Don’t Be Fooled. Hollywood Diversity Really Didn’t Progress That Far In 2017

We’ve made important baby steps, but have we really move that far forward?

How Far Has Diversity In Hollywood Really Come In 2017?

by Jazmin Kopotsha |
Published on

To put it one way, 2017 has been a year of twists and turns. And justly expected, the world of film and television has once again been a relatively good reflection of where we’re at in society. The poignancy of The Handmaid's TaleThe Handmaid's Tale didn't resonate so significantly for no reason.

As always, diversity is the buzz word that most often gets thrown around when people talk about how well the likes of Hollywood is reflecting and representing the vast population of people who consume its output. And while we can quite happily celebrate the steps taken to ensure that people on and off screen are well paid, dually accounted for and fairly included in an industry that’s historically very quick to stereotype and discriminate, the end of the year is as good as time as any to take a look at how far we’ve been able to move the conversation on in the last 12 months.

A study released in June by the Creative Artists Agencyrevealed that movies with diverse casts did way better at the box office than those without. And while it may be something that sounds incredibly obvious to most of us, we’re also well aware that despite the slightly ironic monetary value, it hasn’t always panned out that way on screen.
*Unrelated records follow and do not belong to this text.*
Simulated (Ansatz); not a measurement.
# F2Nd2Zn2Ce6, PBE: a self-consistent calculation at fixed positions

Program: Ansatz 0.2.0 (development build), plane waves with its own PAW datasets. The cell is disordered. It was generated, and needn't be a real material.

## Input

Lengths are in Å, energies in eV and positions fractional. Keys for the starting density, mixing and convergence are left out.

Nevertheless, we’ve had a great year for firsts. Jordan Peele became the first African American director to earn more than $100 million from his first feature film, Get Out. Hidden Figures was the first movie with multiple female leads to be number one in the box office beyond it’s first week since The Help came out in 2011. Girls Trip was the first film of 2017 to gross $100 million at the box office.

What this tells us though, is that while appetite for diverse programing is present (as it ever was), attitudes at the top table seem not to have moved very far forward in recognizing the success of films that satisfy this particular need.

If you remember the #OscarsSoWhite controvosy of 2016, you’ll already be familiar with Jada Pinkett Smith as a prominent mouthpiece for (the lack of) diversity in Hollywood. Most recently though, she spoke quite poignantly about her film Girls Trip, and it’s exclusion from the Golden Globes nominations.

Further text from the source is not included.